This vehicle's unassuming appearance belies the fact that it was instrumental in one of the most revolutionary scientific discoveries: finding hydrothermal vents and chemosynthetic deep-sea life. ANGUS (Acoustically Navigated Geophysical Underwater System) was a pioneering deep-sea search-and-survey system developed at WHOI. Equipped with powerful strobe lights and 35-millimeter cameras, it was lowered to the depths on a cable and towed by a ship. ANGUS's 12-foot, 2-ton steel frame was designed to withstand collisions with seafloor rocks. Painted on its side (not visible) was the motto: “Takes a Lickin’ But Keeps on Clickin’.” (WHOI Archives)
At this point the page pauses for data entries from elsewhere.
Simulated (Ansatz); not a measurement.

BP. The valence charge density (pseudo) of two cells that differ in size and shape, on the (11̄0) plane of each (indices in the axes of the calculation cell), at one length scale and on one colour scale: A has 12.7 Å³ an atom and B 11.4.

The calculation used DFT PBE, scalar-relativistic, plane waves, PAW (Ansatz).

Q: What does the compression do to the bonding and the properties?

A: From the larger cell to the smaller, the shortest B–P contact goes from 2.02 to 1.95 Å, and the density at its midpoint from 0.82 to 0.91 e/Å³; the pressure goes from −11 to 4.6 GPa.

The research vessel Knorr towed the deep-sea platform called ANGUS just above the seafloor 8,000 feet (2,500 meters) below the surface. Its lights and camera took photos every 10 seconds. These frames show the moment of discovery—the sudden appearance of a dense accumulation of live white clams. Within hours, the clams led scientists to find hydrothermal vents for the first time. (WHOI Archives)
Even more startling than finding seafloor hydrothermal vents was the completely unexpected discovery of life that thrives in the abyss in the absence of sunlight—like these human-sized tube worms with tulip-looking heads. Instead of living via photosynthesis, communites of microbes live via chemosynthesis. They convert chemicals coming from the vents into organic carbon, the building blocks of life, which sustains higher organisms in the food web. (Jack Donnelly, Woods Hole Oceanographic Institution)
The manipulator arm of the human-occupied submersible Alvin reaches toward a black-smoker chimney, seen through the sub's viewport, at 17°S on the East Pacific Rise. Hot hydrothermal fluids surge through the chimney at velocities of 1 to 5 meters per second. The “black smoke” consists of an abundance of dark, fine-grained, mineral-rich suspended particles. When the hot fluid mixes with cold seawater, they precipitate to form solid chimney structures. (Meg Tivey, Woods Hole Oceanographic Institution)
All living things need energy. People and other animals get their energy from the food they eat. But plants on land and microbes that live around hydrothermal vents manufacture their own food. Plants harness energy from sunlight to make their food, a process called photosynthesis. Vent microbes use chemosyntheses, getting energy from chemicals in hydrothermal fluids to create food. (O. Paul Oberlander)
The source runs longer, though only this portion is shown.